For most of the world, tomatoes eventually become a tasty red fruit that plays a crucial role in thousands of recipes around the world.
But what happens when the fruit fails to keep its part of the bargain and remains green?
Our bizarre weather has made the growth of tomatoes erratic this year because of the rain and flooding in the South and East, the droughts in the Southwest and the fact that in the Pacific Northwest, summer only began last week.
And now that fall is approaching, some gardeners are despairing. As a result, The Food Watchdog and other food information sites are getting swamped with questions from readers pleading for answers, theories, hard science, grandma’s old tricks and even wild guesses on what do with their mostly green crops.
Of course, we can fry or bake them or make green salsa.
Here is a link to a simple recipe to this mostly Southern fried tomato delight that Jolene George offered the readers of The Oregonian.
Another of our readers suggested making green tomato relish and sang the praises of this recipe from farmgirlfare.com, which I’m going to try this weekend.
With a little care, you can store green tomatoes wrapped in newspaper until they turn red. It’s not the greatest flavor, but whenever I’ve tried it, it was still better than store bought – at least in the Northwest.
When you think you’ve reached the end of your growing season, remove the tomatoes that have even the slightest blush of pink or yellow color.
Place them in a cardboard box lined with newspaper or paper towels. You can lay a second layer of tomatoes – but no more – on top of another sheet of paper. Place the box away from direct sunlight in a pantry, garage, basement or any place where the temperature is between 65 and 75 degrees. Depending on the temperature, within a week to 10 days, you’ll have enticing red tomatoes.

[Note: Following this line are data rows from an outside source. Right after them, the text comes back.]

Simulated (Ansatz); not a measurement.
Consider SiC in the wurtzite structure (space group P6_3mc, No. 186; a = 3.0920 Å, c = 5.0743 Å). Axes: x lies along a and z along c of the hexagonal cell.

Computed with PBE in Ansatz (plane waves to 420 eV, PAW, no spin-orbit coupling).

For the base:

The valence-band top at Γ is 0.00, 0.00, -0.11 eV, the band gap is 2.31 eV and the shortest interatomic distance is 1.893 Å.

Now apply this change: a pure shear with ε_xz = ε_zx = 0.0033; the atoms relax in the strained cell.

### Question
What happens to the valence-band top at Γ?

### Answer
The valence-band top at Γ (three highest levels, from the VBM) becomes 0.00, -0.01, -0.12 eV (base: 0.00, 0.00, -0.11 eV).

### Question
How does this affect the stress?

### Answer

If you’re lucky enough to harvest tomatoes ripe from the vine, the crew at the Cook’s Illustrated test kitchen has done research on how to make the most of them.
Their food scientists placed one batch of tomatoes stem-end up and another stem-end down on plates and stored them at room temperature. The following week, nearly all the stem-down tomatoes remained in perfect condition, while the stem-up tomatoes had shriveled and were inedible.